Skip to content

Lesson 3.5: Backup and Restore

Welcome to the final lesson of Phase 3! You've learned how to persist data with volumes, bind mounts, and tmpfs. Now it's time to learn how to protect that data. In this lesson, you'll master techniques to back up and restore Docker volumes – a critical skill for any production deployment. By the end, you'll be able to safely back up your stateful containers and recover from disasters.


Learning Objectives

TIP

By the end of this lesson, you will be able to:

  • Explain why backing up volumes is essential for stateful applications.
  • Perform a backup of a volume using a temporary container.
  • Restore a volume from a backup using a similar technique.
  • Automate volume backups using simple scripts.
  • Understand best practices for volume backup strategies.
  • Differentiate between backing up volumes vs. bind mounts.

1. Why Back Up Volumes?

Volumes are the primary way to persist data in Docker (e.g., databases, application data). While they survive container removal, they are still stored on the host filesystem and can be lost due to:

  • Host disk failure.
  • Accidental deletion (docker volume rm).
  • Corruption or human error.
  • Migration between hosts.

Regular backups ensure you can recover critical data. Docker itself does not provide a built-in backup command for volumes, but the Docker ecosystem makes it easy to back up volumes using simple containers.

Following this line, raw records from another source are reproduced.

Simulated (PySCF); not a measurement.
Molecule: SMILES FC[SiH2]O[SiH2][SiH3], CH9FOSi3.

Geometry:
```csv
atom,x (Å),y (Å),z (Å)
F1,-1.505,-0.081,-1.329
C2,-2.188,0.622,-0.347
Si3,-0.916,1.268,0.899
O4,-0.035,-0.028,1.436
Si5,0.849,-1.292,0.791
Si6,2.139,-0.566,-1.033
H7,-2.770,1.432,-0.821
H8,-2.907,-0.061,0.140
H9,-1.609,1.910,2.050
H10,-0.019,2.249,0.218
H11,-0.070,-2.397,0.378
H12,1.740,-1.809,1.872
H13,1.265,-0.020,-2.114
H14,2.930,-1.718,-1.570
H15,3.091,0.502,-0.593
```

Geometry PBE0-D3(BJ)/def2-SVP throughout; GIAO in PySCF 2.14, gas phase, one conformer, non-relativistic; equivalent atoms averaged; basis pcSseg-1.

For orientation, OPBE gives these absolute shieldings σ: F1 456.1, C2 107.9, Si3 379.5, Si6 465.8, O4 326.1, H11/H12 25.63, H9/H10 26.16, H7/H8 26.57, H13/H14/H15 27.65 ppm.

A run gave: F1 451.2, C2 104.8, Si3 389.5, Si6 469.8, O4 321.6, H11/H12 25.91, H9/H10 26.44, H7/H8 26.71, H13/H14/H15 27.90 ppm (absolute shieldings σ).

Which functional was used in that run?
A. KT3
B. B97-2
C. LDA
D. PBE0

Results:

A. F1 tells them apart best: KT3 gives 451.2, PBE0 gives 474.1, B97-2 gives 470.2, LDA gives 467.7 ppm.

2. Backup Strategy: Using a Temporary Container

The standard approach to backing up a volume is to run a temporary container that mounts the volume and creates an archive of its contents, then saves that archive to a safe location (e.g., host directory, cloud storage).

Basic pattern:

bash
docker run --rm -v volume_name:/source -v /host/backup/dir:/backup alpine tar czf /backup/backup.tar.gz -C /source .
  • --rm removes the container after it finishes.
  • -v volume_name:/source mounts the volume to be backed up at /source.
  • -v /host/backup/dir:/backup mounts a host directory where the backup file will be stored.
  • alpine is a small base image with tar.
  • tar czf /backup/backup.tar.gz -C /source . creates a compressed tarball of the entire /source directory.

3. Performing a Backup

3.1. Backup a Named Volume

Assume you have a volume named postgres-data used by a PostgreSQL container.

  1. Stop any containers using the volume (optional but recommended for data consistency). If the database is writing while you back up, you might get a corrupted backup. For databases, consider using native dump tools (e.g., pg_dump) instead of file-level backup.

  2. Create a backup:

    bash
    docker run --rm -v postgres-data:/source -v $(pwd):/backup alpine tar czf /backup/postgres-backup-$(date +%Y%m%d-%H%M%S).tar.gz -C /source .

    This creates a timestamped backup file in the current directory.

3.2. Backup an Anonymous Volume

Anonymous volumes (with random names) are harder to identify. Use docker volume ls to find them, or better, give your volumes names. If you must back up an anonymous volume, mount it by container:

bash
# Find the container using the anonymous volume
docker ps -a

# Backup by referencing the container's volume mount (using --volumes-from)
docker run --rm --volumes-from some_container -v $(pwd):/backup alpine tar czf /backup/backup.tar.gz -C /data .

But naming volumes is strongly recommended for manageability.

3.3. Backup Bind Mounts

Bind mounts are host directories; you can back them up using standard host tools (e.g., tar, rsync). Docker doesn't provide special commands for them. For consistency, you may need to stop containers that write to the bind mount.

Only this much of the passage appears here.